Most Inspirational Fandom: Special Olympics is leading an inclusion revolution


Special Olympics was included in FanSided’s Fandoms of the Year for 2022, selected as the Most Inspiring Fandom of the Year. Check out the rest of the list here

There was really only one athlete in my family, growing up — my older sister Jenny.

I played basketball and baseball, intermittently and badly, but I had no shortage of opportunities. I dabbled in soccer and swimming, tried fencing, golf and tennis, even ran cross-country for a season. My high school baseball team was so desperate for warm bodies that I was an every-game varsity starter as a sophomore, despite not recording a single hit all season long. Joining a youth league was as simple as signing up but even that level of structure didn’t wasn’t a necessity — there was always a pick-up game in some neighborhood driveway or local park to join. That is to say, I played because I could, because it was always right in front of me.

For Jenny, as a young woman with an intellectual disability growing up in the early 1980s, Special Olympics was the only option. She’s now participated in Special Olympics programs for more than 30 years — softball, swimming, basketball, floor hockey, track and field and more — with enough ribbons and medals to put my handful of participation trophies to shame.

We both loved sports but I never had to worry about opportunities to play. As long as I was interested, there was something there. If it wasn’t for Special Olympics, Jenny might never have had a chance to play any organized sports.

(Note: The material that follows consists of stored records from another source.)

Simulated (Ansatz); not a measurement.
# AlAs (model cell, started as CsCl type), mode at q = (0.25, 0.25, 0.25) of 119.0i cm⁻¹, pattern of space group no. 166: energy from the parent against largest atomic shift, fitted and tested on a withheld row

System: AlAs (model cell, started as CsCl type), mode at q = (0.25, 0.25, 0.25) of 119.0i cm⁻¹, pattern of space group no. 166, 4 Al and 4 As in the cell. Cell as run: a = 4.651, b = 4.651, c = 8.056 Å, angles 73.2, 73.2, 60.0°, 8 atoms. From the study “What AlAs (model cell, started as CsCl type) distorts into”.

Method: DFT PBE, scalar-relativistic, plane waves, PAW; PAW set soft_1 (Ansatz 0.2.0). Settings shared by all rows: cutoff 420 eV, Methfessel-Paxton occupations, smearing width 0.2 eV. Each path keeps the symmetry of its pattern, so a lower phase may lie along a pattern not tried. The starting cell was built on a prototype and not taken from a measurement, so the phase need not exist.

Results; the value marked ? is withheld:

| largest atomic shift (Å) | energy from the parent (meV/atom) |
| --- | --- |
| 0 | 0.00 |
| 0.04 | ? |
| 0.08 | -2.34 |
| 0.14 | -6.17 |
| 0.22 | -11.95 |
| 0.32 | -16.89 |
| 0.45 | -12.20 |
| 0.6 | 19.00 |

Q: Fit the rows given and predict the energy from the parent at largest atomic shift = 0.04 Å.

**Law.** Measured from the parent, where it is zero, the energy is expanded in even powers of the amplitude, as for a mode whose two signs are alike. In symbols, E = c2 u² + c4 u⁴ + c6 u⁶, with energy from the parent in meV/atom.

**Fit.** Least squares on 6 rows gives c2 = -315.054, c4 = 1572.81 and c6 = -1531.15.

Special Olympics is about so much more than just an opportunity to play sports

This year, I had the opportunity to join more than 70 of my FanSided and Minute Media co-workers in Orlando, as we volunteered for the 2022 Special Olympics USA Games. This was a chance to build on the partnership our company has entered into with Special Olympics and see the power and scale of their work.

We helped greet athletes and families as they arrived at the facilities, hearing their stories of travel and years of preparation. We were able to speak to athlete advocates and hear about the value of wraparound programs like health screenings and other Healthy Athlete initiatives.

We had the privilege of watching the opening ceremonies, where more than 5,000 athletes from all 50 states and the Caribbean celebrated themselves and each other. And we had a chance to see, up and close and personal, what it meant to have a chance to not just play, but to compete.

After that experience in Orlando, I had a chance to appear on the Inclusion Revolution podcast with some of my co-workers and host Novie Craven, a Special Olympics athlete and an employee of Special Olympics International. Toward the end of the conversation, Novie asked each of us what inclusion meant to us and I had an opportunity to really bring together the experiences of my own family with my experiences as a volunteer and my role in helping tell stories of inclusion here at FanSided.

"“I spent a lot of time thinking about this question and how I wanted to answer it, and I think my answer was changed a lot by my experiences in Orlando. At a basic level, inclusion is an opportunity to participate. In terms of Special Olympics, it’s an opportunity to be a part of these programs and play sports and participate. But I think inclusion is about so much more than just participation, it’s access to not just the opportunity to play but the full range of outcomes.”“In the Special Olympics context, it’s not just the opportunity to play sports, it’s the opportunity to have the full range of experiences that sports provide. It’s the opportunity to be challenged at your level, and to overcome challenges. It’s the opportunity to be on a team, to build relationships, to build friendships. To be coached, to take feedback, to set goals and improve and overcome obstacles. It’s the opportunity to not just be on a team but figure out your special gift, what is it that you as an individual can provide and bring to a team.”“It’s not just that you get to play softball or you get to swim, it’s that you get to be an athlete and everything that means.”"

Partnering with Special Olympics to help tell their stories and promote their mission of inclusion is an honor and has helped me understand more deeply what being an athlete has meant to my sister. It’s a movement that everyone can learn from and everyone can be a part of.

Everyone getting the opportunity to be the best version of themselves — how could you not be a fan of that?